The $4,000 raised from drink and lantern sales at the event will be donated to the American Red Cross for victims of hurricanes Katrina and Wilma.

We do this good thing for peace and tranquility in the world, said Than Htut Aye, also originally from Myanmar. The theme of the festival is thanks, luck, hope and renewal," he said, all needed in a year that saw "many natural disasters throughout the world, including the U.S."

Vatcharee Tongkatecha helped make 700 floating lanterns in the traditional Thai style for yesterday's ceremony. Artificial lotus blossom petals circle the Styrofoam base and fresh orchid blossoms decorate the interior of the lantern. Each is fitted with a small candle and three joss sticks.

Traditionally, the floating base of the lanterns were made from a slice of banana tree stalk. But even today in Thailand, the Styrofoam is used, she said.
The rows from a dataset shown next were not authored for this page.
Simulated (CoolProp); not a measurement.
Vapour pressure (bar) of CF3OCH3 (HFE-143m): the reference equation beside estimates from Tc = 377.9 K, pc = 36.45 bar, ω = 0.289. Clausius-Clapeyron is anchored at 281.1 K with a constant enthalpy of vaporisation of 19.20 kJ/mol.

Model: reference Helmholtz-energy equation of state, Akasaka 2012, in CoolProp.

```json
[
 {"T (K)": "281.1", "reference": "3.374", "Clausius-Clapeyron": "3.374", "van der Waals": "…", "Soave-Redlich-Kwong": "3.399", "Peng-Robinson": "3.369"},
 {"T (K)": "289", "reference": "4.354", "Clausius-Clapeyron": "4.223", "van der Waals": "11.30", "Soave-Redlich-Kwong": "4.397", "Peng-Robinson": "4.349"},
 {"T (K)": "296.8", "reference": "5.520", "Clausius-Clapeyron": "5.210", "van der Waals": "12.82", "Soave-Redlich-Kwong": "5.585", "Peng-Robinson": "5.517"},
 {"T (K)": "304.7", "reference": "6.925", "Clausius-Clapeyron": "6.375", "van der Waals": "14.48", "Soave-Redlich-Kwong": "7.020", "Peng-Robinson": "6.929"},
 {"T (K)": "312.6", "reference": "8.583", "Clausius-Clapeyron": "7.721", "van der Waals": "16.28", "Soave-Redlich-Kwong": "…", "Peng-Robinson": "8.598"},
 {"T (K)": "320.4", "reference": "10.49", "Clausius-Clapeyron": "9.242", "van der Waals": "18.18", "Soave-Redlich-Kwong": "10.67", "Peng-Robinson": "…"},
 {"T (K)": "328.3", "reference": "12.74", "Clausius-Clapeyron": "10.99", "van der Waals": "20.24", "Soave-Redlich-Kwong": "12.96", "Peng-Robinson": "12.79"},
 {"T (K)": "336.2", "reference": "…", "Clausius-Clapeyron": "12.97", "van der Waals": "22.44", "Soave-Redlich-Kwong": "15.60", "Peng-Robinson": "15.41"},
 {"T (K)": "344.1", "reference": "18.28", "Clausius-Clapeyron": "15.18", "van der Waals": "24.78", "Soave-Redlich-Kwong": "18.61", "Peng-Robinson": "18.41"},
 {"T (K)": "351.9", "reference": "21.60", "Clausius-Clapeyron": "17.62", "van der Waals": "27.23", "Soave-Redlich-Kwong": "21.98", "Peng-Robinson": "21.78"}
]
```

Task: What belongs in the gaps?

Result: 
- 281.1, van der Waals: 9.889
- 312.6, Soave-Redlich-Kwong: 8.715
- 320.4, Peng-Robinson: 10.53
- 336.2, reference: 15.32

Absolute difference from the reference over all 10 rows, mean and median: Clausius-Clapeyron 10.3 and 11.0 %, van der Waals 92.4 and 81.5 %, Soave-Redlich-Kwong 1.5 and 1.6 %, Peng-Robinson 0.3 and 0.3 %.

As they float away, people traditionally offer prayers for a good year and ask forgiveness for sins.

Tongkatecha, 60, lives in Thailand, where she will return in January to care for her elderly mother. But she spent the past year in Hawaii visiting her son, an Air Force air traffic controller who will be going to Afghanistan in January.

When she released her own floating lantern, she didn't just pray for her son's safety, she said: "I pray for the whole world."